Wednesday, December 12, 2007

But it's safe here...

I always hear people say things like "that doesn't happen here, not in MY town." I hear it quite a bit from people around here. They live in denial. They leave doors and windows unlocked, keys in cars, even with the cars running (I've seen cops do this as well) and most are generally oblivious to the world arouond them. Where I live we used to have a tiny county police station within walking distance from my house. It's since been closed and now the closest State police headquarters are maybe 10 miles away.

The thing is, bad things DO happen here. More often than you might think. In Newark where I go to school there is an armed robbery or home invasion in the student newspaper almost weekly, yet our school administration doesn't consider it necessary to allow campus police to carry their weapons. Instead they must radio the station if they're responding to a call and think they might need a gun.

Things like this do happen. The woman in the article was carjacked not half a mile from my house.

An elderly couple not too far away from me was murdered a year or two ago by a man with an Axe who had broken into their home. I don't understand how people can expect that "the cops will get here in time to save me." or worse, they realize that the cops can't protect them and still convince themselves that they're insulated from the violence in the world and that owning a gun will only increase, not decrease that violence. They see only violence, unable (or unwilling) to see the difference between the predatory violence of criminals and the protective violence of their fellow citizens. They don't understand, as Sir Robert Peel explained, that the duties of the police and citizens are intertwined. In a general sense, citizens are the police, and the police are citizens. It doesn't matter whether an armed citizen already at the scene stops a threat, or whether a responding police officer does. Marko explained that perfectly in a recent post and I think his words are worth quoting.

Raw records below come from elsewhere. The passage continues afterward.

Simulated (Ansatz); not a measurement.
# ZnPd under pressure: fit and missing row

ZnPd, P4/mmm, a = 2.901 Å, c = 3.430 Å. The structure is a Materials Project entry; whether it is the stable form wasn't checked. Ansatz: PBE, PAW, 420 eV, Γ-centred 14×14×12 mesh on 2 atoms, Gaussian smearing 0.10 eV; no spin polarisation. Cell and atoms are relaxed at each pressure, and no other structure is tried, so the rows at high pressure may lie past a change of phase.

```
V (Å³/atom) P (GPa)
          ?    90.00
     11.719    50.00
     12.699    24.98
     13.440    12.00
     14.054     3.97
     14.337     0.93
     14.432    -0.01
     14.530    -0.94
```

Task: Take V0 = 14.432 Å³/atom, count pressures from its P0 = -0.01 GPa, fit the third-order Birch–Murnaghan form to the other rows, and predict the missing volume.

"I've said it before, but it bears repeating: the only thing that will stop an armed attacker on the spot is a person with a gun of their own. Gun haters realize this as well, which is why they rarely ever suggest disarming the police. They, too, rely on the gun to protect themselves from harm--they just feel all high and mighty because they outsource the task.

The number of casualties at the site of an attempted mass shooting is usually determined by whether the gun used to stop the killer is already at the site, or whether it must be carried there in the holster of a police officer."